Chapman and I toured southern Ontario tomato farms and processors 16 years ago, and shot youtube video, but youtube didn’t exist, so we didn’t know what to do with the video.

Here it is.

Trevor Wilhelm of the Windsor Star reports that bankrupt Maidstone tomato processing company received a controversial $3- million provincial grant is expected to plead guilty next month to purposely mislabelling products as organic.

An order signed by a Toronto judge states that William (Bill) Thomas, owner of Thomas Canning, has agreed to plead guilty on behalf of the company and pay a $40,000 fine. In exchange, several other charges against the company and Thomas himself will be withdrawn.

The judge’s order states the guilty plea must be entered no later than Nov. 23. Thomas’s next scheduled court appearance in Windsor is Nov. 6.

The guilty plea and $40,000 fine is part of a joint submission from prosecution and defence lawyers. But the judge’s order states the court is not bound by that submission.

According to documents previously filed in Ontario court by the Canadian Food Inspection Agency, Thomas and his company are accused of 11 offences in contravention of the Food and Drug Act, the Consumer Packaging Act and the Canada Agricultural Products Act.

Thomas Canning and its owner are accused of labelling regular canned tomato products as organic.

The company and Thomas were also charged with falsifying the country of origin on their products between September 2013 and July 2015, passing off American tomato products as Canadian with labels that read “Product of Canada.”

Thomas was also charged personally with lying to a federal food inspector on Jan. 8, 2015, about canned tomato paste sold under the brand Tree of Life.

The company’s website, which is no longer accessible, previously stated that Thomas Canning charged a 20 per cent premium for organic products.

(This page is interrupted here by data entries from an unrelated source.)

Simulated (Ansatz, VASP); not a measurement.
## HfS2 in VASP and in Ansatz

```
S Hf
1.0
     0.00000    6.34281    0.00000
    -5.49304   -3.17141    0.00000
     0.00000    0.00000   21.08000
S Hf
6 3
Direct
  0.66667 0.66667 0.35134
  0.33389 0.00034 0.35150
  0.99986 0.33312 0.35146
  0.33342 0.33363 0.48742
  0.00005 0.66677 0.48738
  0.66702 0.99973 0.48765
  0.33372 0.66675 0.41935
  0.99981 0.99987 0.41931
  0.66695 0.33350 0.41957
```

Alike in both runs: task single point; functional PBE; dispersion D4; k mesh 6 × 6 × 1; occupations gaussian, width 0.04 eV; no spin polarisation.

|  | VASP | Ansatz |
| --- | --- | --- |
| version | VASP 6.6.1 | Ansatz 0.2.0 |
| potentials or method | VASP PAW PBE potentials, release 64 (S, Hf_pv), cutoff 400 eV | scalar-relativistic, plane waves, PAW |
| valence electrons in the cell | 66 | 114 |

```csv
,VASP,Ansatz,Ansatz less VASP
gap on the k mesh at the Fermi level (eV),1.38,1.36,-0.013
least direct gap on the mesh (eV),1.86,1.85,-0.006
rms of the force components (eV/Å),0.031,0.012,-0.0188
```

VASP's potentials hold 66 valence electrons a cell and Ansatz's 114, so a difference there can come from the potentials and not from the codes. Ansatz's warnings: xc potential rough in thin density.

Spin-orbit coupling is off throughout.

Thomas Canning received a $3-million grant from the province in 2014 to build a new fruit and vegetable processing facility. The plant was never built.

Farmers planted additional crops, signing contracts with Thomas Canning to supply tomatoes to the new plant. Those additional tomatoes rotted in the field.

Before the company went into receivership earlier this year, nine farmers were suing Thomas Canning for $2.85 million for reneging on contracts to grow tomatoes in 2016.

The Ontario Ministry of Agriculture, Food and Rural Affairs has said it’s fine with the way Thomas Canning used the money. The ministry said the money was used to create and retain jobs, rebrand its Utopia products and open up markets in Nigeria and China.

After receiving the $3 million, Thomas Canning went bankrupt. That process is still winding its way through court.

‘Pure greed’ UK couple who faked holiday sickness are jailed

A couple have been jailed for making fake holiday sickness claims in a landmark case.

Liverpool Crown Court heard Deborah Briton, 53, and partner Paul Roberts, 43, tried to claim compensation by stating they and their two children had fallen ill on holidays to Majorca in 2015 and 2016.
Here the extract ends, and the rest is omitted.